It was the kind of afternoon that makes foreign-policy watchers reach for the rewind button. Strikes threatened. Strikes canceled. A presidential announcement that Iran's supreme leader had, in fact, agreed to a deal — all before the evening news cycle had a chance to catch its breath.
Sen. Adam Schiff of California wasn't buying it. Speaking out in remarks covered by The Hill, the senator said Trump's account of the Iran negotiations “lacks a lot of credibility” and accused the president of “telling falsehood after falsehood” about where things actually stand with Tehran.
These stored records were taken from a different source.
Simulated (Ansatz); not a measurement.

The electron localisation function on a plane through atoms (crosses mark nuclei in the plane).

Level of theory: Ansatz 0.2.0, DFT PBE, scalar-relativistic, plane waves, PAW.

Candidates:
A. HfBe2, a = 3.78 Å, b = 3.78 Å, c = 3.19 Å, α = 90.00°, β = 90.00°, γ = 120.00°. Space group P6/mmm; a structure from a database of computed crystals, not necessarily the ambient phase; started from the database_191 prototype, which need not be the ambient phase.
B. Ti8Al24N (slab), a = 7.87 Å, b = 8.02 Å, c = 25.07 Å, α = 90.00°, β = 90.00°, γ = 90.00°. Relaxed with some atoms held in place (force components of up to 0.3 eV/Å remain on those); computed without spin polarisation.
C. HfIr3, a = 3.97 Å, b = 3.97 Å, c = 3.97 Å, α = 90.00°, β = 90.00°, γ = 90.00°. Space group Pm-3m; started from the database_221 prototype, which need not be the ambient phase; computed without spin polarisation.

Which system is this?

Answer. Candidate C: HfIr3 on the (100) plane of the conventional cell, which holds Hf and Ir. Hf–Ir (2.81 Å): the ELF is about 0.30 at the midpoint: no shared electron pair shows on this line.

The sequence of events that prompted Schiff's broadside was, by any measure, a tight one. Trump raised the specter of intensified military action against Iran, then stood it down, claiming a diplomatic breakthrough with the Islamic Republic's supreme leader. No corroborating statement from Iranian officials followed. No U.S. allies confirmed the terms. The deal, as described by Trump, existed largely in his own telling.
Schiff's critique lands at a moment when the credibility of White House war-and-peace messaging is already under scrutiny on Capitol Hill. Democrats have pushed for congressional oversight on any military action involving Iran; Republicans have largely deferred to executive authority on the matter.
The Hill reported the senator's comments without a specific date attached to a formal agreement, which itself became part of Schiff's point. A deal that cannot be dated, sourced, or confirmed by the other party is, the senator suggested, not much of a deal at all. The next round of talks, if there are any, will carry that question into the room with them.